DIY CNC Quilting Machine with LinuxCNC

Converting a midarm frame for CNC control with LinuxCNC, generating gcode with Fusion 360

Since this gets a bit long, I’ll include links to each section.

  1. Machine In Operation (Demo)
  2. Backstory
  3. Electronics
  4. Drive System – X Axis
  5. Drive System – Y Axis
  6. Sewing Machine
  7. Generating gcode
  8. Work Samples
  9. My Wife’s Quilting Instagram

Product links are to exact listings I used in this build. As an Amazon Associate I earn from qualifying purchases.

Machine In Operation (Demo)


My friend’s wife also quilts. She was upgrading and needed to make space for her new machine. That’s how I ended up with a Little Gracie II quilting frame. My wife taught herself to quilt on a Brother PQ1500SL, but wanted to upgrade to a machine with more stitch options. So that freed up a midarm machine. A new stitch regulator, a bunch of tweaking alignment, and replacing some wheels/bearings and we had a midarm machine quilting setup.

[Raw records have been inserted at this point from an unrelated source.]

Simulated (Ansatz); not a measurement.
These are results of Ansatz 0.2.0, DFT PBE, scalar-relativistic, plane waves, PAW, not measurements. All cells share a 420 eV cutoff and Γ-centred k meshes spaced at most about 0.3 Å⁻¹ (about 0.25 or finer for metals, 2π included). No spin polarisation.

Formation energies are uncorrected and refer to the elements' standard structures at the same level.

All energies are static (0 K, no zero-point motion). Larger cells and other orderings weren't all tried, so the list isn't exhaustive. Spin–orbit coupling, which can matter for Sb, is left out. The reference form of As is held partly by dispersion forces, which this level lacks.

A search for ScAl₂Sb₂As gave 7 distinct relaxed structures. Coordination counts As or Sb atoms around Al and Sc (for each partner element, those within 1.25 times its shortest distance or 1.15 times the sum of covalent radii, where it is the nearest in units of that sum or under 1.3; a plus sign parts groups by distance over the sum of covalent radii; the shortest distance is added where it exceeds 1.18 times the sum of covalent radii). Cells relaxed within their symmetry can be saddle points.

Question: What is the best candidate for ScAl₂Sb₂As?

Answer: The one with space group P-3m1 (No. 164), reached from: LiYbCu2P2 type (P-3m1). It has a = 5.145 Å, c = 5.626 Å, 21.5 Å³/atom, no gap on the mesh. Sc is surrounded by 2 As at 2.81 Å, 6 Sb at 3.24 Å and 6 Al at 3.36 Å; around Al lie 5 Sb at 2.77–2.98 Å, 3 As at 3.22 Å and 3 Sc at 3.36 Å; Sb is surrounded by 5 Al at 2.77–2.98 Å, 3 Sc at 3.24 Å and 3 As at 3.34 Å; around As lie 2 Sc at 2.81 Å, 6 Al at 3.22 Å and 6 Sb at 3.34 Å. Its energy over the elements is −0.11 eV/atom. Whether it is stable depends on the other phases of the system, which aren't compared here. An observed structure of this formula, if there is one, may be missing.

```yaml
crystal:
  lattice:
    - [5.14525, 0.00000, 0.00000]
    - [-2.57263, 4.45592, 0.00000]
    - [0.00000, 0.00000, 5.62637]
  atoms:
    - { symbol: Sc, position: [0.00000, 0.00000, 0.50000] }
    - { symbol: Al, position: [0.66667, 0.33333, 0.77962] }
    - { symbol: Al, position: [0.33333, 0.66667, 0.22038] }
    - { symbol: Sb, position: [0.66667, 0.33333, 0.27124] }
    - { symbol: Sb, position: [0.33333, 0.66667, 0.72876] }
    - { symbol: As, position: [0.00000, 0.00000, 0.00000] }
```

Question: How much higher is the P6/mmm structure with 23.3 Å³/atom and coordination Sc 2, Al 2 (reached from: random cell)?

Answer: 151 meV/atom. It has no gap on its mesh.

It turns out that using a quilting frame takes more patience than my wife has and more skill than I have.

I’ve had some CNC parts since the economic stimulus act of 2008. Specifically, I used my tax rebate to purchase a Keling Technology 425oz-in 3 axis kit with 3x KL4030 drivers, 3x 425oz-in NEMA23 steppers, a 36v power supply, and a C10 breakout board. I had used these parts in a hardware store/dumpster CNC project. My router wasn’t actually useful, so I yanked the steppers for this.


This isn’t overly complicated, steppers and drivers are connected according to the datasheets. While only the X and Y axes are driven, I’m pretending there is a disconnected Z axis to make generating gcode easier. There are no limit switches, homing switches, or spindle control. Starting and stopping the sewing machine is done manually. Sewing machine speed is controlled by the stitch regulator.

Related post: CNC Keypad / Custom USB Keyboard for LinuxCNC

Drive System – X Axis

The X axis is a set of 2 parallel belts because I found that moving the carriage with a single point of contact led to too much skew and the rollers binding. To drive both belts, I’m using an 8mm rod held by pillow blocks. Since I have to couple to a shaft, I’m using a 3:1 reduction to further limit acceleration.

The pillow blocks are spaced down from the underside of the table to allow room for the 60 tooth pulley. The idler pulleys are mounted in 3d printed blocks attached to sides and table, guiding the belt from top to bottom through a 3/4 in hole.

The X axis belts are attached to the carriage at 2 points using a 3d printed bracket and some laser cut acrylic. To tension the belts, I just pulled them tight with zip ties. I don’t want this to be too rigid in case the machines tries to rip itself apart.

To align the carriage after attaching the belts, I used a framing square to set the carriage straight before tightening the grub screws on the drive pulleys on the 8mm shaft.

Drive System – Y Axis

The Y axis is smaller with less weight to throw around so I used a smaller stepper to simplify attachment. I just used steel Nema 23 mounting brackets, attached the stepper with pulley and measured where everything else needed to align. Attached to the carriage by a 3d printed block holding laser cut acrylic. Belts are clamped with laser cut acrylic, wrapped around m4 bolts.

Sewing Machine

My wife upgraded to a new sewing machine, which freed up her old Brother PQ1500SL. It’s a solid machine, but it only does straight stitches. Perfect for quilting! I couldn’t’ figure out adjusting machine speed so I just bought a new Grace SureStitch Stitch Regulator specific to that machine. It uses encoder wheels against the rollers to sense how fast the machine is moving relative to the frame and speeds up / slows down the sewing machine to compensate. The idea is to have an even stitch length.

Generating gcode

I’m looking for an easier solution, but this works for now. Autodesk Fusion 360 is my preferred CAD/CAM package. When all you have is a hammer, everything looks like a nail…

I start with one sketch on the XY plane that outlines my work area (quilt width x by 5 inches y). I then make another sketch on top of that with my row heading down, then another sketch with the row coming back. Splitting into multiple sketches like this makes it easier to get the segment order right when selecting the contour for 2d trace. I pretend I’m using a 45 degree V bit.

Work Samples

At first, a lot of inspiration came from WALK: Master Machine Quilting with your Walking Foot. Diamonds, zigzags, scallops are super easy (and very uniform)

Eventually we branched out into things that can really only be done with CNC. That’s my wife’s heartbeat as captured by her Apple Watch, turned into a vector, used to quilt a blanket for our daughter. She literally put her heart into it.

That’s my wife’s signature, vectorized and used to ‘sign’ her quilt in contrasting thread.

I drew a star pattern for the baby blanket for our son.